[video] Staten Island’s soldiers, veterans shorted on housing stipend

Sen. Charles Schumer, speaking at the College of Staten Island with Borough President James Molinaro and state Assemblyman Michael Cusick (D-Mid-Island), called on the Department of Defense to put soldiers and veterans living on Staten Island and going to college on an equal footing with their counterparts in the other boroughs. Photo and caption courtesy of the Staten Island Advance / SI Live.

STATEN ISLAND ADVANCE – Add the Department of Defense to the long list of agencies that slight Staten Islanders.

Borough veterans in college and active-duty soldiers get thousands of dollars less than their counterparts in New York City’s other four boroughs because an “arbitrary” process put Staten Island into its own funding category, U.S. Sen. Charles Schumer (D-N.Y.) said.

“On Staten Island, the housing benefit is treated differently than for everyone else in New York City,” Schumer said yesterday afternoon at the College of Staten Island. “The Department of Defense classifies Staten Island separately from New York City. Now they claim, ‘Well, we did that because there are lower living costs on Staten Island.”

Veterans attending college and active-duty military personnel receive a Basic Allowance for Housing (BAH) to help defray some cost-of-living expenses so that they can better concentrate on their studies and make a smoother transition from soldier to student, said veteran and CSI student David Colon of South Beach.

“A lot of veterans, when they come home and become students, what they have a problem with is work — they wind up having to find two jobs and three jobs because they don’t get that supplemental income that the rest of the city gets,” Colon said. “The whole purpose of the stipend was so veterans would have an easier time acclimating to student life and not having to worry about working a full-time job.”

Using a common military pay grade of E-5 as a comparison, BAH recipients on Staten Island get 42 percent less assistance than those in the other boroughs — that translates to about $900 less per month for housing for veterans in college, according to numbers provided by Schumer’s office.

“When I came to school, this veterans center [on the CSI campus] was just kind of starting up, and these guys help us get registered, they help figure out what classes we need to take, they help guide us and maybe figuring out a major that will help you get a good job in the future,” said veteran and CSI student Lee Siegfried of Huguenot. “I think it’s great that the government will give us money for a basic housing allowance, but there’s no reason that they should fine you — basically, they’re fining these guys $1,300 to $1,500 a month for living on Staten Island.”

The fix can be accomplished administratively by the DoD without having to navigate legislative hurdles, Schumer explained, and he hopes to hear from the department soon.

“The city, the state, the Port Authority, the MTA — Staten Island is equal when it comes to increasing tolls but it’s not equal when they want to take care of our veterans,” said Assemblyman Michael Cusick (D-Mid-Island). “Let’s make sure that Staten Island is treated equal. Last I checked, we’re still part of New York City, and so are our veterans.”

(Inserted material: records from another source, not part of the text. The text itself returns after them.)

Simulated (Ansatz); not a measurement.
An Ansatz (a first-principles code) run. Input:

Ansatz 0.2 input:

The New York City Housing and Vacancy Survey, conducted every three years by the federal Census Bureau, found that the median Staten Island rent was $900, while the Bronx’s median rent was lower, at $820, and Brooklyn’s median rent was slightly higher, at $919.

“Our veterans are one segment of our population who should never be denied what’s due to them, and our government has a habit of doing that,” said Borough President James Molinaro.